One of the most celebrated, interesting and integral of the thirty-some Nuragic well-temples, where water worship was practiced, its name ‘fontana coperta’ (or covered fountain) well expresses its function and fine state of preservation. Three kilometres from Ballao, a town in the historic Gerrei region – along provincial road SP13 that goes from the town of Escalaplano - is the sacred well known as Funtana Coberta, nestled in a verdant valley floor closed in at its eastern end by a small hill.

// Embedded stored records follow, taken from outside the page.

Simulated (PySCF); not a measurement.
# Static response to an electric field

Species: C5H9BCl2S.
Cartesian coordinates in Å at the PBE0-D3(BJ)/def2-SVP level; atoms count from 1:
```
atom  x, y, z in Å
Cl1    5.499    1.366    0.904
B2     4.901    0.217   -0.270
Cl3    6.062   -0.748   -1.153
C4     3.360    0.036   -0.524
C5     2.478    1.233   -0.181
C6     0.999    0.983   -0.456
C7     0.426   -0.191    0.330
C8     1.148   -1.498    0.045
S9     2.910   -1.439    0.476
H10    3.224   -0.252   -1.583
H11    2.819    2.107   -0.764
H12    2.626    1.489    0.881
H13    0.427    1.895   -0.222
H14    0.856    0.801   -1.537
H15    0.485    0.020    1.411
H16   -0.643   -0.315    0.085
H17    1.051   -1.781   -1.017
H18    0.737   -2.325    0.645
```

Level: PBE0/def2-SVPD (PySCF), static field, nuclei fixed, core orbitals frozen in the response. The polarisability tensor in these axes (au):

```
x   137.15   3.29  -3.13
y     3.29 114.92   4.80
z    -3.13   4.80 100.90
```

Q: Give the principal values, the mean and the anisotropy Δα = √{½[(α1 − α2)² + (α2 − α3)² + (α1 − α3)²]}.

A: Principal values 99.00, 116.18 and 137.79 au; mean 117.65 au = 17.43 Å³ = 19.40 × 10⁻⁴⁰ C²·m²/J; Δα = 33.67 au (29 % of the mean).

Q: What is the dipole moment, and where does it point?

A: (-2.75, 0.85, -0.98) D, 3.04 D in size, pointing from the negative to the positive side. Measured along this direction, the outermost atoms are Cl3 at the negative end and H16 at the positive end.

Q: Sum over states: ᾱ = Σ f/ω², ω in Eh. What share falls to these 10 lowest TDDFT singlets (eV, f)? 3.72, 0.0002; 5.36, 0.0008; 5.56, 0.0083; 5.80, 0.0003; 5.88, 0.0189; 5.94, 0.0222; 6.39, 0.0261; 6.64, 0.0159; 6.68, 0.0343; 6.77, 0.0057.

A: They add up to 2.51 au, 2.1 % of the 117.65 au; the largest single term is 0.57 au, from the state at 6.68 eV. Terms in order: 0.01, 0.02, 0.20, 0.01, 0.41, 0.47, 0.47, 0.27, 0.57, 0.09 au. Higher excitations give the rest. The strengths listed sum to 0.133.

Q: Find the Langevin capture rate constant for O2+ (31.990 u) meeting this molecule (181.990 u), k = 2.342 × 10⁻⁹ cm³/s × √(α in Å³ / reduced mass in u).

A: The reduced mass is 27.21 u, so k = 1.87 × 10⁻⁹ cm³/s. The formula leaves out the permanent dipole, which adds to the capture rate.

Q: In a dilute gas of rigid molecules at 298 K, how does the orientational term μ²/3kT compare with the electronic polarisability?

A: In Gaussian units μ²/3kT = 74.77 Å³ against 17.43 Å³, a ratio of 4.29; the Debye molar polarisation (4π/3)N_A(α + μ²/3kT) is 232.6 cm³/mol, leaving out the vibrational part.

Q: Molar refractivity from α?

The entire 10½ metres long building was built with freshly rough-hewn irregular limestone blocks of equal thickness, squared on the façade. The layout is unusual: two wings of different lengths give rise to an atrium whose original flooring can still be seen today. As with most sacred wells, it is divided into three parts. On the surface is a small, almost two-meter wide, open-air rectangular atrium (or vestibule), a stairway with twelve narrow steps, beautifully finished and covered by a stepped ceiling made up of twelve degrading architraves tucked into the walls to echo the line of the steps below, leads to the tholos-style room. The tholos is itself built in the shape of a small nuraghe, an almost circular 3½ metres wide subterranean room under a 5½ metres high false dome. The care with which the dome was made is remarkable. It has a drum wall where a protrusion marks the location of the stairway and the two wings of the atrium above. The slight convexity of the walls is also remarkable, it seems to beckon the faithful towards the inside of the temple. The floor is made of limestone slabs carefully laid down in a radial pattern. It is here that we find the actual water well, dug some five meters deep into the base rock and covered with 36 rows of stones, with an opening – about a meter wide - from which the spring water flows.
All that remains now of the elevated structures on the outside is the perimeter wall in the shape of a keyhole that encloses the atrium and the drum of the well. One metre from the main room, another rectilinear structure has been discovered, but not yet studied. The shape of the building is similar to that of many other sacred wells, for example the sanctuary of Santa Vittoria in Serri. Surprisingly, it bears a very close similarity to the sacred well of Garlo, a building from the 2nd millennium BC boasting almost the same structure and dimensions brought to light in 1981 in Bulgaria, ancient Thrace, 50 km from Sofia, close to the Aegean Sea. Amazingly, the two buildings differ by only a few centimetres.
The archaeological digs were begun in 1918 by Antonio Taramelli, and then restarted in 1994 (until the most recent activity in 2008), when it was possible to date the temple to between the 13th and 9th centuries BCE. Most of the finds consist of ceramic fragments from the Recent to Final Bronze Age. They are fragments of careened vases with oblique shoulders, hemispherical bowls and necked ollas. There were only a few finds of Nuragic crockery, most dating to the Roman Age. The bronze artifacts found are bits of ox hide, fragments of votive swords and small bronze pieces, such as the head of an archer, the ear of an animal and a foot with base.